Younten Tshedup 

Thimphu dzongkhag court’s criminal bench sentenced Khandu Wangmo to a concurrent prison term of five years after finding her guilty of three counts of sedition.

According to the judgement passed yesterday, she was sentenced to five years each for the three seditious letters she distributed in Thimphu to implicate her former husband, Yeshey Dorji, who was a drangpon, and his family members.

The 15 years sentencing was, however, reduced to a concurrent sentencing of five years and Khandu Wangmo will serve the sentencing after completing her nine years imprisonment for her involvement in the criminal conspiracy case.

The conspiracy case, which the same criminal bench passed judgment last month, is in the High Court after three defendants appealed.

Khandu Wangmo was found guilty of distributing three seditious letters, which she wrote to implicate Drangpon Yeshey Dorji and family so that she need not pay the Nu 8 million loan she took mortgaging his properties.

The content of the seditious letters was mostly about people of Kheng disgruntled against the Tsa-Wa-Sum.

According to the judgment, Khandu Wangmo had made an official of Bhutan Narcotic Control Agency (BNCA) place the seditious letter under the table of Drangpon Yeshey Dorji’s sister who works there, police constables to place the letter in Drangpon Yeshey Dorji’s house in Changjiji, to youth in town and also in a car belonging to Yeshey Dorji’s former brother-in-law in Babesa.

It stated that Khandu Wangmo also sought the help of an ophthalmologist to distribute the letters.

Khandu Wangmo had promised job opportunities, scholarships abroad, and military training in India to those who had helped her distribute the seditious letters.

Khandu Wangmo was convicted as per section 331 (e) of the Penal Code of Bhutan, which states that a defendant shall be guilty of the offence of sedition if the defendant issues a scurrilous and malignant statement against His Majesty or the Royal Government with the intent to defame, disrupt, encourage contempt, or incite hatred of the people against Bhutan.”

The offence graded a third-degree felony.

During the court trial, Khandu Wangmo had claimed innocence and blamed all the individuals involved in distributing the seditious letter and framing her. However, the court ruled that she could not substantiate her claims and all the evidence showed she was responsible for writing the seditious letters and distributing it.

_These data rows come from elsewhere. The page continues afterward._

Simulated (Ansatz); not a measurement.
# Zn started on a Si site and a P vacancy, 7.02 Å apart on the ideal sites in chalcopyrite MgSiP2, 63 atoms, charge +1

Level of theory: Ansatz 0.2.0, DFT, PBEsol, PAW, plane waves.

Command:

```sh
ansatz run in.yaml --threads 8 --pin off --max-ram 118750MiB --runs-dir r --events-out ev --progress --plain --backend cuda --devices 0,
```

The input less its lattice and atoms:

She also contended before the court that all the individuals involved in the case should be implicated for sedition but the court ruled that while some people did not know the content of the letter they were distributing, others who knew did it on the behest of Khandu Wangmo that it is for national interest and that they did not have seditious intent.

Meanwhile, the Office of the Attorney General (OAG) in a press release issued yesterday evening appealed to the High Court for a harsher punishment.

It stated that while the Thimphu dzongkhag court found her guilty on three counts of sedition charges and sentenced her to 15 years in prison, it only awarded five years imprisonment. “The OAG after careful consideration and analyses of the judgment opines that since the defendant has been proven beyond reasonable doubt on all the three separate counts, the sentencing should have been at least 15 to 27 years.”

The OAG stated that the wide discretion exercised by the trial court with the award of five years sentence, which could have been a maximum of 27 years ‘dishonoured the Tsawa-Sum and disrepute the efforts of the investigation and prosecuting agencies.’

It stated that the OAG as the central prosecution and litigation institution was concerned that the meagre sentencing of such heinous crimes, derogates the principle of deterrence and proportional sentencing to crimes committed against the state. “The OAG is concerned that such sentencing will establish a wrong precedent and pose a grave concern to our security, sovereignty and constitutional sacrosanctity of our established institutions.”